Doing a PhD is not easy, and the School’s supervisory system and research training programmes have been carefully designed to provide you with the very best foundations for successful completion, and for a successful post PhD career.
Expert and supportive supervision lies at the heart of any successful PhD. At Queen Mary, you will work with two supervisors who together will provide you with clear guidance and support throughout your studies. Supervision will be led by your Primary supervisor, who will be an expert in your chosen field of research and who will advise you on the principal aspects of your research (literature, methods, analysis and interpretation, and writing strategies), assist you in identifying research and other training needs, and offer direction and support in moving on to the next stage of your career. In the first year you will typically meet with your Primary Supervisor fortnightly, with more or less frequent meetings in Years 2 and 3 depending upon your needs and the stage of research you are at.
You will also be appointed a Secondary Supervisor, who you will see less frequently and who will provide you with broader expertise on which to call upon, offer continuity of supervision if your Primary Supervisor is absent (due to illness or study leave, for example), and more personal contact with other members of the School. Where appropriate, for example, where a non-academic partner institution is involved in your research, you may also have an additional Advisor drawn from the relevant organization.

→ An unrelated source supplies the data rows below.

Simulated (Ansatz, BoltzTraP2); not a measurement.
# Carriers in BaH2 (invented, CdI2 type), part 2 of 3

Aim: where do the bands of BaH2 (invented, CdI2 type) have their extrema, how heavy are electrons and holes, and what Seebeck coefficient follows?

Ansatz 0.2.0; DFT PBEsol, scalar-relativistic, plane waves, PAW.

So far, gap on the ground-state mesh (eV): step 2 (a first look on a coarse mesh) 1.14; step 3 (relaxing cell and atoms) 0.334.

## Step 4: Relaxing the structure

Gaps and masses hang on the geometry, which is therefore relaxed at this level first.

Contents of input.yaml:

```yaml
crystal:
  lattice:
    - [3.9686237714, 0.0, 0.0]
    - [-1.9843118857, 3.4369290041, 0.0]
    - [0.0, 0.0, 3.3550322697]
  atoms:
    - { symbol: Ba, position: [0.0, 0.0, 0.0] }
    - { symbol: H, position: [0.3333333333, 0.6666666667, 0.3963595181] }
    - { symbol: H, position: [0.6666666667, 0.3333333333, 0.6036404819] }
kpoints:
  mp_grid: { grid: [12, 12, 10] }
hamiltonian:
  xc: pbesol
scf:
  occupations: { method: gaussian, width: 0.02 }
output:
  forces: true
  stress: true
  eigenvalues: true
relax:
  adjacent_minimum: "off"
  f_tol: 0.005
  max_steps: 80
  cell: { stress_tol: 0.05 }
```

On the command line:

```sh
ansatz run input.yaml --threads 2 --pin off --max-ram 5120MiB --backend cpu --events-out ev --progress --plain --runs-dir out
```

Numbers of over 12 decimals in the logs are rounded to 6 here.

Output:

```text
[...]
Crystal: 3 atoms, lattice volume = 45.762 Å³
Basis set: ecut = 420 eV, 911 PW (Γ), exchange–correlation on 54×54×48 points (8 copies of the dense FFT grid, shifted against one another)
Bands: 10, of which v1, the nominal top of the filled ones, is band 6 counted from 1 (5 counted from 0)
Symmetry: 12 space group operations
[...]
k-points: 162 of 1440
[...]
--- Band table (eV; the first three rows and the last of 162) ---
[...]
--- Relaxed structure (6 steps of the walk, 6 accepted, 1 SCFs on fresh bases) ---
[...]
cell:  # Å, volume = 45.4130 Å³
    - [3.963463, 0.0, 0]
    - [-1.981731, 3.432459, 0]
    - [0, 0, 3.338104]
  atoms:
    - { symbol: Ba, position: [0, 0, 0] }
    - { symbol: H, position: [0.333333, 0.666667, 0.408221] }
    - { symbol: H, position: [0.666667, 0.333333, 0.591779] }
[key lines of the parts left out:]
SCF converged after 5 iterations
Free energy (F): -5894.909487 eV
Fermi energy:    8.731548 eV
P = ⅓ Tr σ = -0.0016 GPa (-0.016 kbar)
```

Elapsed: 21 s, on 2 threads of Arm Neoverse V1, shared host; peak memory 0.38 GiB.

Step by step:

All of the School’s supervisors receive regular training, and staff may not act as a Primary Supervisor unless they have already supervised a student to the successful completion of a PhD.
The School believes that training is a crucial part of the PhD process; helping you to develop the skills necessary to undertake the PhD and the further research and transferable skills that will enable you to develop a successful career post PhD. As a result, our PhD students follow a carefully designed training programme that covers both subject specific research skills and personal and professional development.
This program is supplemented throughout by the opportunities afforded to our students through the School’s numerous seminar and research meetings (see Research Environment and Facilities) as well the opportunity to undertake some paid demonstrating work to help develop your teaching skills.
Human Geography training
The School offers a suite of training programmes for its human geography students. Most training falls within Year 1, but with further advanced training in Years 2 and 3. Which parts of this training you complete depends upon your prior research training experience and needs.
First year PhD students without a Masters in Geography or related social science subject from an ESRC recognised training outlet take the School’s own ESRC recognised training module GEG 7113 Social Science Research: Methods and Methodologies (taught jointly with the Department of Geography, UCL). This highly innovative and well regarded course provides access to a wide range of research expertise and facilitates, and the rapid establishment of an extensive research network consisting of other postgraduate students and staff across the two Schools. Those new to Geography may also take the School’s Thinking Geographically Masters module, providing an advanced in introduction to key approaches and issues of concern in contemporary Human Geography.
The School also provides a programme of advanced training through Years 2 and 3. Training sessions are designed to provide additional, advanced research, methodological and transferable skills for PhD students at different stages of their research careers. Sessions are taught by members of the School and take the form of 2-3 hour workshops open to other social science PhD students across QMUL. Topics include: Working with Translators, Politics of Overseas Fieldwork, On-line Surveys, Archives for non Historians; Spatial Statistics; and Working with Museums. Further, more specialist sessions are convened on relevant topics (for example, Publishing in Geography) at lunch times specifically for the School’s PhD students.
Physical Geography/Environmental Science training
Most training for Physical geography/environmental science students falls within Year 1 of the PhD, with students taking two specially designed modules – GEG 7203 Physical Geography Research and Practice, and GEG 7204 Project-Specific Research Training. In Years 2 and 3 advanced training is undertaken by a variety of mechanisms, including attending short courses or workshops, demonstrating on undergraduate modules, and participating in school outreach activities, with the mix of mechanisms tailored to meet your needs. The whole programme is greatly enhanced by the opportunities you will have to access state-of-the art equipment in the School’s own recently refurbished laboratories as well as in the Centre for Micromorphology (CfM) and Centre for Aquatic and Terrestrial Environments (CATE) at Queen Mary.
Further training in Personal and Professional Development
The School’s own training programme is further enhanced by the training opportunities provided by College. College training focuses mainly, but not only, on issues of personal and professional development (writing and presentation skills, teacher training, intellectual property rights, ethics, dissemination and publication, and so on). It is delivered through 3 outlets: The Faculty programme in Personal and Professional Development each Wednesday afternoon through semesters 1 and 2 of years 1-3; the College’s Learning Institute, which provides a comprehensive set of free training sessions and workshops relating to Personal and Professional Development for staff and students; and the College’s Careers Service, which provides advice on an individual basis by appointment on a range of career opportunities for post PhD. For those that require it, language training is available through the College’s Language Training Unit.